The Asa French House

The Asa French House

                                                                The Asa French House

                            Asa French house with 1876 Fire Dept bell in forground
 The Asa French House from the south

The French family is one of Braintree’s oldest families and the Asa French House, located at 766 Washington Street, is one of Braintree’s oldest homes – and the oldest property owned by the Historical Society.  The house, built about 1699 by Thomas French (1657/8-1717), the eighth child of English colonists, John and Grace French, was originally part of a large family farm.  Thomas French was born in Braintree on March 10, 1657/58 and in about 1695/6 married Elizabeth Belcher (1677-1718) and had ten children.  The house then remained in the French family for many generations.  Much of what is visible on and inside the main block of the present house dates from the 1800s.  The ell is a twentieth-century addition. Little, apart from the central chimney, remains of the original structure. 

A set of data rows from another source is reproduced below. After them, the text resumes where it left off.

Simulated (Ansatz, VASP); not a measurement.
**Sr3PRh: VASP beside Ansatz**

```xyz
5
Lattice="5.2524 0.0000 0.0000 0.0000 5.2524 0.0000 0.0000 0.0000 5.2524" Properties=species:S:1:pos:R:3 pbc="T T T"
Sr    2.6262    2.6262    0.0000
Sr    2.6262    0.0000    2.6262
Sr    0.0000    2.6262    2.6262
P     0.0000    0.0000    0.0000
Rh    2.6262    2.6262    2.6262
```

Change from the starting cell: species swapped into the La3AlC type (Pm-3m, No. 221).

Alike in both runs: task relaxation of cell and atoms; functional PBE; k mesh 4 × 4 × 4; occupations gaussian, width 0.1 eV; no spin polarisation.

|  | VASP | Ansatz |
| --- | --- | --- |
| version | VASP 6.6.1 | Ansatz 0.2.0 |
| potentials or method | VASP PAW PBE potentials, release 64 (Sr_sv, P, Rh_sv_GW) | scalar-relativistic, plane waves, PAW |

The most prominent resident of the house was Asa French (1775-1853), a civil engineer who opened the first Braintree post office there in 1825. He served as the Town’s first Postmaster for the next 17 years, later serving as Town Clerk and Town Treasurer. The classically inspired formal entrance and moldings were probably added by Asa French.

The house sold out of the French family from 1964 to 1976, when it was purchased by a French family cousin, Charlotte Valentine Taylor, who donated it to Thayer Academy, located across Washington Street.  Ultimately, the house was given to the Braintree Historical Society in 1999.  Since then the exterior of the building has been extensively renovated, preserving its historic character, with local and state funds provided through the Community Preservation Act. At present, the French House is leased as a private residence.